Event tickets are $30 per person. Please visit the website at www.camerasforkidsfoundation.org for additional information or call BaCA at 954-284-0141. Bailey Contemporary Arts. 41 NE 1st Street, Pompano Beach, FL 33060. (954) 786-7824.
Evolution is a showcase of works accomplished by a select group within the organization, who continue to work together to evolve and flourish within their respective genres. While the works featured may vary in style and medium, they all share a common theme. The works reflect an ongoing metamorphosis of the individual efforts to tell a story of the artist’s journey from where they began, where they are now, and what lies ahead in the future.
Re-Produce will entice you to discover what others miss. This juried group exhibition curated by Lisa Rockford showcases artworks created from found objects, unexpected debris materials and other overlooked components. Look at the world through artists’ eyes and watch the ordinary transformed into works of splendor. Join us for the complimentary artists’ reception on September 8, 2016 at 6:00PM. FREE. Dates and hours of admission available online. Bailey Contemporary Arts (BaCA). 41 NE 1st Street, Pompano Beach, FL 33060. (954) 284-0141.
SWIMMING with NARCISSUS investigates identity and persona of both of the artist, and of the viewer, as provoked by the artist. The exhibit is a survey of atypical self-portraits. Instead of a tangible reflection of the figure based in realism, these contemporary approaches are instead conceptual meditations of the psyche, where representations of the self may be distorted and altered, resulting in a diverse embodiment of identity.

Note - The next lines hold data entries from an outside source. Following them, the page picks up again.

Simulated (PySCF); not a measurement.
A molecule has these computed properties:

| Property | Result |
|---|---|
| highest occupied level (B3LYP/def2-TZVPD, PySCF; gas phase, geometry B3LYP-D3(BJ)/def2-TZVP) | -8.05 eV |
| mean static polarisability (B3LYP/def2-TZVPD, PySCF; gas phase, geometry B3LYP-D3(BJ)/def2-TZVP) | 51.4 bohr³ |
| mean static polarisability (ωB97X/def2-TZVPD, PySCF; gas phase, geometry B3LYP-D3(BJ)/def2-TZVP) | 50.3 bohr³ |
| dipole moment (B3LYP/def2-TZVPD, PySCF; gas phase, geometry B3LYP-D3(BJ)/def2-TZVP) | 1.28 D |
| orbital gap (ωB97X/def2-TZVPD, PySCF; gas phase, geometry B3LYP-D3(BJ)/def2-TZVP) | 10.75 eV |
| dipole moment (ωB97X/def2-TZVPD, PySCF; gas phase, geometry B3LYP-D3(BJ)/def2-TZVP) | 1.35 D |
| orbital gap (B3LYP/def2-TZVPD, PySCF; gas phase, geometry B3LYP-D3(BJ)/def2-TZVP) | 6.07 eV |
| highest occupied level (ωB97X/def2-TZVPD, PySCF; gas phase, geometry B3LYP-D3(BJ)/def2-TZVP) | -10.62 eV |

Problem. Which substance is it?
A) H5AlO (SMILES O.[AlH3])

Throughout the exhibit, viewers will also be confronted by sculptural artworks with reflective or mirrored surfaces, inherently bringing the viewer into the work, and provoking fractured and distorted reflections, thereby causing them to consider the subjective nature of how one views their own image.
The opening reception on July 21 will feature a performance by Kikimora, with electronic and acoustic music by Amir Sultan Roth. Also during the reception will be an interactive FunClicks photo booth, in which visitors can create their own unique self portrait, take home a free print, as well as add the image to the exhibition!
Olga Saretsky - Kikimora
Cat Del Beuno
Deming King Harriman
Christin Paige Minnotte
Broward County has grown immensely in the span of a century, emerging as a metropolitan area and major tourist destination and its architectural development has an interesting history.
This exhibition, a series of photographs on panels, represents some of the most prominent examples of architecture throughout the County, charting its growth from the settlement of Fort Lauderdale into its most current iterations. From suburbs to skyscrapers, this exhibition aims to acquaint the public with the buildings, their architectural history and the urban phenomena throughout the region.
Through original research, the curators hope that the exhibit will serve as a catalyst for more in depth studies regarding the area’s built environment, while celebrating and exploring how buildings embody past ideals, present concerns, and future aspirations.
This exhibition is possible due to generous funding and support from the Broward Cultural Division, the Florida Atlantic University School of Architecture, and FAU’s Broward Undergraduate Research Award. We are especially thankful to Dawn Robinson-Patrick, Jeffrey Huber and John Sandell. The exhibition was co-curated by Fredo Rivera and Vladimir Kulic and presents the work and research of students at FAU’s School of Architecture. Participants in the exhibition include: Heather Akers, Jammy Chong, Nick DiMattia, Christopher Emile, Catheryn Espino, Emelia Fischer, Christie Garcia, and Christopher Sartori.
Building Broward Videos: Video 1 | Video 2
"What's your Story?" is a celebration of the rich history of Pompano Beach's African American community through stunning photographs. Many dating from the 1930s, the photos in the exhibition are a remarkable visual journey that highlights past generations of local family members and community leaders. The photos were culled from the archives of the African American Research Library and the Cultural Center of Broward County.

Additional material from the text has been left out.